The `New` function takes a parameter called `env`. It denotes the network environment and consumed

by [hashicorp/memberlist](https://github.com/hashicorp/memberlist).

Default configuration is good enough for distributed caching scenario. In order to see all configuration parameters,

please take a look at [this](https://godoc.org/github.com/tochemey/olric/config).
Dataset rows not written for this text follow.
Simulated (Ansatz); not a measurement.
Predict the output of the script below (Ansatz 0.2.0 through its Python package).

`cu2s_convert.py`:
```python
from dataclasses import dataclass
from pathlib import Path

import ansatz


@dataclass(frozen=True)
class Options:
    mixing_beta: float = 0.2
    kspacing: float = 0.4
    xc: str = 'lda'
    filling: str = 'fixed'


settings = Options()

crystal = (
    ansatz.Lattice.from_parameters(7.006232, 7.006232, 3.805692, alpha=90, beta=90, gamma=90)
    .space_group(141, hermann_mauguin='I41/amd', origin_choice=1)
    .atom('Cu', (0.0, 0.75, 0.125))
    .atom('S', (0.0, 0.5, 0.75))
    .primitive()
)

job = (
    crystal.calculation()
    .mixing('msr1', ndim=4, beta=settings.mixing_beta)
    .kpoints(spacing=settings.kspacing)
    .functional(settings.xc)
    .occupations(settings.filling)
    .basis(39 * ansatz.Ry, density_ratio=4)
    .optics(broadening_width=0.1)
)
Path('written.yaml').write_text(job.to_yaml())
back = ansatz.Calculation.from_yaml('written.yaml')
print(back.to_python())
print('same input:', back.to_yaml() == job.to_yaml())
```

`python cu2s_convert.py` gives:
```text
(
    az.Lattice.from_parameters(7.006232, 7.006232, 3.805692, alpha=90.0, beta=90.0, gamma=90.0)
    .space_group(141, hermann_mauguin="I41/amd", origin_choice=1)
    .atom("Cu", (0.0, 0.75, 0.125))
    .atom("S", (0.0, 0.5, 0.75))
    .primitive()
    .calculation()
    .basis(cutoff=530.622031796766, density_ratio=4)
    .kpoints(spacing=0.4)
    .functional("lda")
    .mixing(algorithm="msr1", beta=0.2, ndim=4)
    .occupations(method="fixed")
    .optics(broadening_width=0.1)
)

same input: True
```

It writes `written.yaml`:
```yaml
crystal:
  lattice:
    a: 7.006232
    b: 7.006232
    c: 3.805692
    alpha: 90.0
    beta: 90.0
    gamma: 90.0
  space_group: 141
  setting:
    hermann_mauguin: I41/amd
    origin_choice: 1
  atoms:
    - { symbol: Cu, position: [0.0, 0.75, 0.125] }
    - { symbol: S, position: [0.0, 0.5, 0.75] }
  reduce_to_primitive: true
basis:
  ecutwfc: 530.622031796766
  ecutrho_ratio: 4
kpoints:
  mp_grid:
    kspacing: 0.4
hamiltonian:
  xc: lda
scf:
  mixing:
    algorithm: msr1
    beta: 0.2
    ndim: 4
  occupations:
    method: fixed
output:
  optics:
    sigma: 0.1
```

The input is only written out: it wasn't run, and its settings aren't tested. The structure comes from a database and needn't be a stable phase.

See [Sample Code](#samples) section for an introduction.



### Network Configuration



In an Olric instance, there are two different TCP servers. One for Olric, and the other one is for memberlist.

`BindAddr` is very

critical to deploy a healthy Olric node. There are different scenarios:



* You can freely set a domain name or IP address as `BindAddr` for both Olric and memberlist. Olric will resolve and use

  it to bind.

* You can freely set `localhost`, `127.0.0.1` or `::1` as `BindAddr` in development environment for both Olric and

  memberlist.

* You can freely set `0.0.0.0` as `BindAddr` for both Olric and memberlist. Olric will pick an IP address, if there is

  any.

* If you don't set `BindAddr`, hostname will be used, and it will be resolved to get a valid IP address.

* You can set a network interface by using `Config.Interface` and `Config.MemberlistInterface` fields. Olric will find

  an appropriate IP address for the given interfaces, if there is any.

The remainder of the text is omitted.